The FOMC trimmed bond-buying by $10 billion for a fifth straight meeting, to $35 billion, keeping it on pace to end the program late this year.

Yellen and her fellow policy makers are debating how long to keep interest rates near zero as the U.S. labor market improves and inflation moves closer to the Fed’s 2% goal.

The policy-making FOMC repeated today that it’s likely to “reduce the pace of asset purchases in further measured steps” and that it expects rates to stay low for a “considerable time” after the bond-buying ends.

Stocks advanced after the Fed announcement, with the Standard & Poor’s 500 index rising 0.6% to 1,952.83 as of 3:19 p.m. in New York. Ten-year Treasury yields fell five basis points to 2.60%.

Updating their economic forecasts, Fed officials predicted their target interest rate will be 1.13% at the end of 2015 and 2.5% a year later, higher than previously forecast. They lowered their long-run estimated rate to 3.75% from 4%, reflecting slower long-term growth for the U.S. economy. Fed participants estimated long-term growth at 2.1% to 2.3%, compared with 2.2% to 2.3% in March.

Stocks Gain

“Inflation has continued to run below the committee’s 2% objective,” Yellen said, and low inflation “could pose risks to economic performance.” At the same time, longer-term expectations are still “well-anchored.”

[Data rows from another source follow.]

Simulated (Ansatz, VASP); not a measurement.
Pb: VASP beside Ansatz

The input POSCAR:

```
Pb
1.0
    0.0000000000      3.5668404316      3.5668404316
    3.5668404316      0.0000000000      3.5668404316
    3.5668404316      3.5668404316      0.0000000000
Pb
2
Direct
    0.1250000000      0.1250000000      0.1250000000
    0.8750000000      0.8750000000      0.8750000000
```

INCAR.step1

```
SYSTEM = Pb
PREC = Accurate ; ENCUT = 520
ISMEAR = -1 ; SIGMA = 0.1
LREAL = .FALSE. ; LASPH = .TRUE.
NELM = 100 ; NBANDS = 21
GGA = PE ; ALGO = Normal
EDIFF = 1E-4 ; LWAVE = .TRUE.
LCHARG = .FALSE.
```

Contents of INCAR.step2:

The personal consumption expenditures index, the Fed’s preferred inflation gauge, rose 1.6% from a year earlier in April, the most since November 2012. The consumer price index, a separate inflation measure, rose 2.1% in May.

Treasuries, MBS

The Fed will divide its bond purchases between $20 billion in Treasuries and $15 billion in mortgage-backed securities beginning in July, the FOMC said in its statement.

Yellen said policy makers are discussing a new set of principles to guide an eventual exit from record easing and expects to announce them later this year.

“The committee is confident it has the tools it needs to raise short-term interest rates” when necessary, she said. The Fed “will continue to have a very large balance sheet for some time.”

Three rounds of large-scale asset purchases intended to hold down long-term interest rates have swelled the central bank’s balance sheet to a record $4.34 trillion. Fed officials are testing tools that will be needed to tie up excess reserves in the banking system, a step they will have to take in order to raise short-term rates.

Steady labor-market gains have bolstered confidence among policy makers that they can wind down asset-buying without endangering the five-year expansion.

Unemployment (USURTOT) held at 6.3% in May, the lowest in almost six years, and payrolls increased by more than 200,000 for a fourth consecutive month, the first time that’s happened since early 2000.

Continued Weakness

Some measures of employment watched by Yellen show continued weakness. The so-called participation rate, which shows the share of working-age people in the labor force, held at 62.8%, matching the lowest since March 1978.

Policy makers are counting on a faster expansion to pull more people back into the labor force. The pace of growth will exceed 3% in the final three quarters of the year, according to economists surveyed by Bloomberg, after a 1% first-quarter contraction caused in part by harsh winter weather.

Manufacturing grew in May at the fastest pace this year, according to data from the Institute for Supply Management. The ISM’s service-industry gauge showed the strongest expansion since August.

“We’ve seen quite the decent rebound in the second quarter, but more importantly, the momentum is building for the second half,” said Ian Shepherdson, chief economist at Pantheon Macroeconomics in White Plains, New York.

Home Construction

Recent reports show that residential construction is stabilizing after it subtracted from growth over the past two quarters.

Builders broke ground last month on 1 million homes at an annualized rate after 1.07 million in April, the best two-month reading since late 2013.

Residential construction is boosting United Technologies Corp., the Hartford, Connecticut-based maker of Carrier air conditioners and Otis elevators. “The U.S. economy feels pretty good,” Chief Financial Officer Greg Hayes said at a June 5 investor meeting. “We still think there’s good momentum,” he said, citing growth in the company’s residential businesses.

The quickening economy and better-than-estimated corporate earnings have pushed up U.S. stocks to new highs. The S&P 500 Index yesterday closed near the record level reached on June 9.

“The committee doesn’t try to gauge what is the right level of equity prices,” Yellen said today. Rather, it looks to see if valuation levels “are outside of historical norms. I still don’t see that broadly.”

Low Volatility

The Chicago Board Options Exchange Volatility Index, a gauge of S&P 500 swings, fell to the lowest since early 2007. Foreign-exchange volatility also has slowed, falling to an almost seven-year low.

Low financial-market volatility has stirred concern among some policy makers. New York Fed President William C. Dudley said last month it may signal investor complacency about risk, making him “a little nervous.”

The FOMC gained three new voting members for this meeting. The U.S. Senate voted last week to approve the nomination of Lael Brainard, former U.S. Treasury undersecretary for international affairs, as a governor. It also approved Stanley Fischer as vice chairman. Loretta Mester on June 1 succeeded Sandra Pianalto as president of the Cleveland Fed.